Re: Patch for fail-back without fresh backup

Поиск

Список

Период

Сортировка

От	Sameer Thakur
Тема	Re: Patch for fail-back without fresh backup
Дата	20 сентября 2013 г. 13:10:49
Msg-id	CABzZFEuJjgc2oPYAJempj2n8WMF5GwdSNwCs__vq4SWzCseOAw@mail.gmail.com обсуждение исходный текст
Ответ на	Re: Patch for fail-back without fresh backup (Samrat Revagade <revagade.samrat@gmail.com>)
Ответы	Re: Patch for fail-back without fresh backup (Samrat Revagade <revagade.samrat@gmail.com>)
Список	pgsql-hackers

Дерево обсуждения

>Attached patch combines documentation patch and source-code patch.

I have had a stab at reviewing the documentation. Have a look.

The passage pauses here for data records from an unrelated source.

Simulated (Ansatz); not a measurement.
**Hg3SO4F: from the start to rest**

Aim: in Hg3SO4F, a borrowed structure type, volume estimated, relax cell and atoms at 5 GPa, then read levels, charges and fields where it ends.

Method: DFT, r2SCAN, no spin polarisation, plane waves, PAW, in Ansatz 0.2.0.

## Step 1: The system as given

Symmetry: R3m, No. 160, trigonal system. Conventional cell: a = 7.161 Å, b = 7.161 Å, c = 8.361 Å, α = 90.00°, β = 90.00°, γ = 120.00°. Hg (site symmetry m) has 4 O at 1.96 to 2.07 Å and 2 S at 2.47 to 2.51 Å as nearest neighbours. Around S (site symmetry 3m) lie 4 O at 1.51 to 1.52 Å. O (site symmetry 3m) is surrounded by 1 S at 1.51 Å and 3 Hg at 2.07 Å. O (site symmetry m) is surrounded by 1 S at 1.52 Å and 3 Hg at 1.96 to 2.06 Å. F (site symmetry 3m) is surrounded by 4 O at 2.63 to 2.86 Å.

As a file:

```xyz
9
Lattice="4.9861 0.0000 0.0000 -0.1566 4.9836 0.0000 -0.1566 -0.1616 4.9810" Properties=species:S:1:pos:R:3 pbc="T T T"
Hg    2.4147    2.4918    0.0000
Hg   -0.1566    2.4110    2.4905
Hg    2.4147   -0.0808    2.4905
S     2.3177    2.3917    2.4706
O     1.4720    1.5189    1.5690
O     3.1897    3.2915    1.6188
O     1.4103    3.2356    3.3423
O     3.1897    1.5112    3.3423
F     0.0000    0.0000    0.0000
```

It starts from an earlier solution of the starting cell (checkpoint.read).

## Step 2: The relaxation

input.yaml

--- a/doc/src/sgml/config.sgml

+++ b/doc/src/sgml/config.sgml

@@ -1749,6 +1749,50 @@ include 'filename'

</listitem>

</varlistentry>

+ <varlistentry id="guc-synchronous-transfer" xreflabel="synchronous_transfer">

+ <term><varname>synchronous_transfer</varname> (<type>enum</type>)</term>

+ <indexterm>

+ <primary><varname>synchronous_transfer</> configuration parameter</primary>

+ </indexterm>

+ <listitem>

+ <para>

+ This parameter controls the synchronous nature of WAL transfer and

+ maintains file system level consistency between master server and

+ standby server. It specifies whether master server will wait for file

+ system level change (for example : modifying data page) before

+ the corresponding WAL records are replicated to the standby server.

+ </para>

+ <para>

+ Valid values are <literal>commit</>, <literal>data_flush</> and

+ <literal>all</>. The default value is <literal>commit</>, meaning

+ that master will only wait for transaction commits, this is equivalent

+ to turning off <literal>synchronous_transfer</> parameter and standby

+ server will behave as a <quote>synchronous standby </> in

+ Streaming Replication. For value <literal>data_flush</>, master will

+ wait only for data page modifications but not for transaction

+ commits, hence the standby server will act as <quote>asynchronous

+ failback safe standby</>. For value <literal> all</>, master will wait

+ for data page modifications as well as for transaction commits and

+ resultant standby server will act as <quote>synchronous failback safe

+ standby</>.The wait is on background activities and hence will not create performance overhead.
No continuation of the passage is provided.